Greetings from our first Friday Feast for 2012! And what a great year it’s going to be with a fantastic line up of guest authors interspersed with the occasional ramble from me.
This week I’m delighted to welcome paranormal and fantasy romance author Shona Husk to the series, and not just because of the drool-worthy recipe she’s about to share. Shona’s August 2011 release, The Goblin King, the first in a paranormal romance trilogy about cursed Celtic heroes and their struggle to be free of the Shadowlands, has been generating loads of buzz in romance land, with good reason. Everyone I know who’s read it, loves it and I’m very much looking forward to getting stuck into my copy.
But Shona’s here to celebrate in indulgent chocolately style the release on January 31st of her novella, BRIGHTWATER BLOOD, from Samhain Publishing. How cool is that title? My mind starts swirling just reading it. But have a listen to this blurb:
Were-lion Lachlan Garvey is closing in on the Brightwater women, the last of a Shamanic line that the Council wants eradicated for their murderous use of magic. One minute he’s in his animal form, examining a dead body in a patch of charred grass. The next, he wakes up human – naked, shot, and lying in a circle of his own blood.

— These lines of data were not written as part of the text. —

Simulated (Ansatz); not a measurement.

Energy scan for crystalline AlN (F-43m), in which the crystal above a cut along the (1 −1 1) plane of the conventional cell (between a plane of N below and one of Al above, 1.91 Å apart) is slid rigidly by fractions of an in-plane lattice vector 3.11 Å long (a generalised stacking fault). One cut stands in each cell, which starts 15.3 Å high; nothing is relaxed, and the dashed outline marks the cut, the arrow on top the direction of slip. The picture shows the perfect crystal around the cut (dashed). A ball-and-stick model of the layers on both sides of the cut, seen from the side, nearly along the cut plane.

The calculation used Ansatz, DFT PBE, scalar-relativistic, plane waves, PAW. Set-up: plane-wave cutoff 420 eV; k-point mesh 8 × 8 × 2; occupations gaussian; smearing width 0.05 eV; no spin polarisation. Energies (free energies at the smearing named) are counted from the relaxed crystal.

Dayna Brightwater is sure the man she’s bound with a blood spell is the one who just murdered her twin sister. Yet even if she did have the stomach for revenge killing, she doesn’t have the power. But what to do with him now? If she lets him go, he’ll kill her, too.
Trapped in the path of a deadly magical fire, Lachlan has to think fast–and talk faster–to convince the beautiful Shaman he’s innocent. As the roaring flames creep closer, Dayna must choose. Trust Lachlan and use magic to save them both…or flee. And live with the knowledge she caused his death, proving that no Brightwater is capable of love.
Warning: Contains a naked hero who’ll do anything to save his life…including saving hers.
Anyway, enough from me. Take it away, Shona.
I love to cook, especially if it involves chocolate. Ice cream, brownies, cookies. Yum. Of course my family reaps the benefit of these tasty treats.
Today I’m going to share a recipe that started as a bit of a challenge. I wanted Toblerone brownies (who wouldn’t, brownies and Toblerone in one mouthful, yum!). The internet was most unhelpful so I set about amending a recipe I had. I have since modified this recipe again so make white chocolate and raspberry brownies (OMG to die for!)
The best part of this recipe is that it’s all done in 1 pot and you don’t need beaters, so there’s very little mess.
If you don’t like chocolate, or calories, look away now.
200g unsalted butter chopped
125g dark cooking chocolate
250g brown sugar
3 medium size eggs
1 teaspoon vanilla extract
250g all purpose (plain) flour
40g cocoa powder
125g Toblerone chopped (or choc chips)
100g Toblerone chopped extra. (I like dark, but milk also works or you could mix and match)
Pre-heat oven to 180C
Line a rectangular cake pan/lamington pan (33 x 23cm) with baking paper.
Melt butter and chocolate in a medium saucepan over low heat until melted.
Stir in sugar, eggs and vanilla.
Then stir in flour and cocoa. Mix well. (I use a whisk)
Add 125g chopped Toblerone and pour mixture into cake pan.
Bake approximately 20-30 minutes. If you like them fudgy 20 mins, or if you like them cakey 30 mins (I always go for fudgy so they are squishy in the middle).
Take out of oven. Sprinkle with chopped extra Toblerone and press into brownies—gently.
Cool, cut and eat. (in that order—trust me they do not cut well hot and they taste better cold)
These will keep in the fridge for four days…maybe longer but I’ve never had the chance to find out as they get eaten too fast.
Phew! Now that’s what I call an indulgent recipe. Thanks, Shona. I think I’m going to test this out on my niece and nephews when they come to visit. That way I’ll get to try a slice while remaining safe in the knowledge there won’t be any leftovers for me to scoff.
All this chocolate has given me severe cravings, but seeing as I’m trying to be good at the moment – boring, I know – I have to live vicariously through others so would love to hear about your favourite chocolate indulgence. Come on, fess up. I’m sure you have plenty!